The Utah State Legislature is currently considering legislation that would significantly limit the use of non-compete agreements in Utah.  Senate Bill 46 (SB 46) has passed the Senate and received a favorable recommendation from the Utah House Business and Labor Interim Committee.  The bill adds to restrictions the Utah State Legislature enacted in 2016, which limited post-employment enforcement of non-compete agreements to one year.  Under the proposed bill, the Legislature would also restrict the reasons for which an employer can seek a non-compete agreement.

Under current law, non-compete agreements in Utah must be no longer than one year, limited to a reasonable geographic area, and intended to protect only legitimate business interests of the employer.  Under common law, legitimate business interests supporting enforcement of a non-compete agreement have included a range of sensitive business information, like trade secrets, intellectual property, business plans, financial information, customer lists, and referral sources.  Courts have also found things like good will, customer relationships, and investment in employee training to be legitimate business interests supporting enforcement of a valid non-compete agreement.  The legislative history of SB 46 shows the Legislature’s intent to substantially limit an employer’s ability to protect many of these recognized legitimate business interests.
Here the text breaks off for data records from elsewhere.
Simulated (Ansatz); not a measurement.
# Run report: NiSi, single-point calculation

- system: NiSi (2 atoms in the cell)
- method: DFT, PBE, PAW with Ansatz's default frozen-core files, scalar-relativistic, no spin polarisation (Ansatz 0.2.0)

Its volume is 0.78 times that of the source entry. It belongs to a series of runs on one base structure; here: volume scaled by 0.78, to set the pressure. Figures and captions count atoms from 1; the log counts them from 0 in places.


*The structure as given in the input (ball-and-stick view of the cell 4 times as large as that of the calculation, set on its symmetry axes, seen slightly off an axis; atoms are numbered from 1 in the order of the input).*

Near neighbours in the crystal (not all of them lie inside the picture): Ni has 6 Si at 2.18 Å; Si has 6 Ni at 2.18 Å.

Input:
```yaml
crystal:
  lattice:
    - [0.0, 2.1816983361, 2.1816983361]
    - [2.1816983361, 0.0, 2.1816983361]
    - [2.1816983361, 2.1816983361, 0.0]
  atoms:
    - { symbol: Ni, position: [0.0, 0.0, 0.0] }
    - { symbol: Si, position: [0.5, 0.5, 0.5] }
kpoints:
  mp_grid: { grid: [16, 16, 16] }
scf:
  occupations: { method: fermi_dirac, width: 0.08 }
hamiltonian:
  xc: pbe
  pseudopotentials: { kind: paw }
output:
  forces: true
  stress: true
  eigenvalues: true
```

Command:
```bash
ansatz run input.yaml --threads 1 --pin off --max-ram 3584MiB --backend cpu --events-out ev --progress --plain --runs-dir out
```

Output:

As initially introduced, SB 46 appeared to be an attempt merely to codify the common law recognition of legitimate business interests recognized by the Utah courts.  While some observers expressed concern about limiting the list of legitimate business interest to only those currently recognized, greater limitations soon followed.  The Utah State Senate amended SB 46 to remove most of the classes of intangible property currently protectible by non-compete agreements, leaving only trade secrets and intellectual property as the legitimate business interests allowed to support enforcement of a non-compete agreement.  Trade secrets and intellectual property already receive substantial protection under state and federal law.  Utah employers seeking to protect other types of information or their investment in good will, customer relationships, or employee training may find themselves with few tools if SB 46 is enacted.